Rail 594: Who’s to say whether Network Rail is getting a bad deal?

There was an awful predictability about the response from Network Rail to the Office of Rail Regulation’s determination on the 2008 Periodic Review. Even before the press briefing by ORR Network Rail had already issued a press release saying there was not enough money to do what it wanted.

Well, Ian Coucher, Network Rail’s boss, was hardly ever going to say that there was too much money available. Certainly, in the 372 page document (available on its website) the ORR there are some strong arguments on why Network Rail should get £26.5bn rather than the £29.1bn it sought for the fourth Control Period (which runs for five years from April 2009). International comparisons with 13 other countries do for example, suggest Network Rail is particularly spendthrift and Network Rail’s base costs still do appear to be remarkably high. In response, Network Rail’s press release was a mere half a dozen paragraphs saying there wasn’t enough money.

This is a weird way to run a railway with a contradiction running right through the thinking behind this process. On the one hand, in letting the franchises, the government has made clear that it expects high levels of growth and expansion for the period under review. Indeed, the whole economics of the railway are dependent on that because a downturn will result in the collapse of the whole franchise programme. On the other, this settlement is about Network Rail keeping a tight rein on costs and ditching considerable parts of its capacity expansion programme – there’s a list of 20 projects on page 368 for which there is no money which includes the Swindon-Kemble redoubling, about which I have written in this column. Of course not everything can be done at once but these schemes, amounting to a mere £365m do seem to be precisely the small scale enhancements that offer the most value in making improvements for passengers. Not, however, in the view of ORR.

A senior source in the industry – not one who is ever wont to hark back to the days of British Rail nostalgically – highlighted the contradiction well by considering what such an approach would have meant in those days: ‘You’d have the chairman telling the person who ran Network SouthEast that he must prepare for massive growth and increase in passenger numbers, while at the same time informing the maintenance guy that is far less money available and that he would have to make cuts in order to meet his targets.’

So, is this a fair package or is ORR squeezing the railway? Frankly, who knows? It is possible to argue it from either side and indeed that is precisely what consultants working for both organisations have done. Both ORR and Network Rail employ outside advisers and, invariably, they come up with the answer that the paying customer is seeking! In reality, the ORR document is one view of what the railway should spend. Just as NR was never going to say there isn’t enough money, the ORR was hardly propose that NR’s budget was too modest.

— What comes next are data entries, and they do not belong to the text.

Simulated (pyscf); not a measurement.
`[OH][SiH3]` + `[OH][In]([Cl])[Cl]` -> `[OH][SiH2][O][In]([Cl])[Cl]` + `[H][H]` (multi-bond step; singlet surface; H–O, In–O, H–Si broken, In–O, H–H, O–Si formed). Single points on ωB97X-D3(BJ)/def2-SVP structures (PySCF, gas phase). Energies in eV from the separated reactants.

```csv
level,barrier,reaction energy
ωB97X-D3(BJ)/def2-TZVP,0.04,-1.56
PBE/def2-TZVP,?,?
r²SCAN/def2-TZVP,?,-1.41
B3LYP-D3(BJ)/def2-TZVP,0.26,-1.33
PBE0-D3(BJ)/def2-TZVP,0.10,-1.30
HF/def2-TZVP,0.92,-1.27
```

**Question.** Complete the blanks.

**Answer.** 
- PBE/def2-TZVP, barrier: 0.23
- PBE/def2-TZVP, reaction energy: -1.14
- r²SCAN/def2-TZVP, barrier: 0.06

Given this, one gets suspicious when ORR starts using clichés like ‘the package is good news for passengers, freight customers and the taxpayer’. It was redolent of the early days of privatisation in 1996/7 when, with the announcement of each franchise contract, the Transport Secretary, Sir George Young would say:’ Today is a good day …’ and so on. The truth of the matter is that it can’t be. In the railways, passengers are set against taxpayers because the less one pays the more the other has to. Indeed, the rail minister Tom Harris has made clear that in future passengers are going to face higher fares in order to reduce the taxpayer’s burden.

If anything highlights the nonsense of this process, which one could call ‘pretend regulation’, it is the notion that Network Rail will be paying £880m for the government guarantee it currently gets on its near £20bn debt (which will make the railways look even more subsidised) and will be borrowing another £10bn without government backing which of course will be far more expensive,. The government has said that it will not support this new lending, and therefore theoretically if Network Rail defaulted, the banks would not be paid. But you only have to look as far as Northern Rock to know that this is not worth the promise it is written on. There is no way that Network Rail will ever default as it would be far too embarrassing for the government and the railways have to keep running.

Above all, though, what is striking about this process is its complexity and the number of uncertainties. Yes, sure, having an annual figure determined by the Treasury was a pretty arbitrary and inefficient way of running a railway, but can anyone really put their hand on their heart and say this one is infinitely better and, for both taxpayers and passengers, cheaper? There was a wonderful simplicity when the railway had to work to a single figure annually and tailor its cloth accordingly. At times that meant unwelcome cuts and there were times BR went much too far, but at least there was financial discipline. This present structure does not seem conducive to such constraints as witnessed by the sickening level of bonuses paid to senior Network Rail staff for doing little else than performing their jobs vaguely competently and padding the timetable so much that delays were bound to go down (I was on a local train the day before writing this column that arrived five minutes early at Paddington). Paying these bonuses in a year when Network Rail was twice given heavy fines seems almost deliberately perverse, two fingers up to the rest of us.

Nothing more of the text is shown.